On a sweltering Monday in late June 2015, the city council in Charlotte, North Carolina, met to discuss, among other items in a seven-hour marathon, how to carry out a controversial new approach to predicting police misconduct. Opinions were divided, and the discussion was tense. One council member was afraid of “upsetting the troops.” A second called the use of data about individual police officers an invasion of privacy. In response, another said, “I’m always a fan of third parties looking over our shoulder.”

Finally, Kerr Putney, soon to be sworn in as Charlotte’s new police chief, got up to reassure the council. He spoke about the need to “balance public need versus what officers may want.” He seemed to persuade several members.

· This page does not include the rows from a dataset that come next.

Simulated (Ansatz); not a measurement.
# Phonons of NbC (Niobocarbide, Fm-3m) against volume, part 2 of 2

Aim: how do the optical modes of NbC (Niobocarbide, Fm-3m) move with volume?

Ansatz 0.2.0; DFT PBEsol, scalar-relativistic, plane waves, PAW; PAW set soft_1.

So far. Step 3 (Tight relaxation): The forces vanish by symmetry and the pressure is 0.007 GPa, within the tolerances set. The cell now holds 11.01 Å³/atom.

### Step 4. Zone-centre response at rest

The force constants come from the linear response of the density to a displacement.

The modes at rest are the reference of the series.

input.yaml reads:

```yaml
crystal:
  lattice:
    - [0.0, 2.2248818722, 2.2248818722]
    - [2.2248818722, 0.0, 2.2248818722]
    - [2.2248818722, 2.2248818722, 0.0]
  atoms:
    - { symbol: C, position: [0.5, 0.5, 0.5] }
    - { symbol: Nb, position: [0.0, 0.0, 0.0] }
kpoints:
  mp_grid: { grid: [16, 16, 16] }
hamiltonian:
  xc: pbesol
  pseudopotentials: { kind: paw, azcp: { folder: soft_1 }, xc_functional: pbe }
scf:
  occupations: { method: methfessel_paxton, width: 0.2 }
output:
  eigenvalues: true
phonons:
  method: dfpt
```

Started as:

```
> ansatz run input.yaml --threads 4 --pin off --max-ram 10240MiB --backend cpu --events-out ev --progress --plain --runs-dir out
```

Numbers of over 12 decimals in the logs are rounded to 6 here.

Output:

“So it won’t be used for retribution?” one asked. “Absolutely not,” Putney replied.

Minutes later, the council voted to work with a group of data scientists to develop a sophisticated system for predicting when cops will go bad. These researchers, part of the White House’s Police Data Initiative, say their algorithm can foresee adverse interactions between officers and civilians, ranging from impolite traffic stops to fatal shootings. Their system can suggest preventive measures — an appealing prospect for police departments facing greater scrutiny and calls for accountability. Two other large departments — the Los Angeles County sheriff and the Knoxville police — have signed on to use the research to develop new systems, and several other agencies have expressed interest. The scientists hope their method can serve as a template for stopping police misbehavior before it happens.

Many police departments have early warning systems — software that tracks each officer’s performance and aims to forecast potential problems. The systems identify officers with troubling patterns of behavior, allowing superiors to monitor these cops more closely or intervene and send them to counseling.

The researchers, a mixed group of graduate and undergraduate students working together at the University of Chicago with backgrounds in statistics, programming, economics and related disciplines, are trying to build a better kind of early warning system. They began their task last summer with a request from the Charlotte-Mecklenburg Police Department: Predict when police officers would participate in adverse interactions with civilians.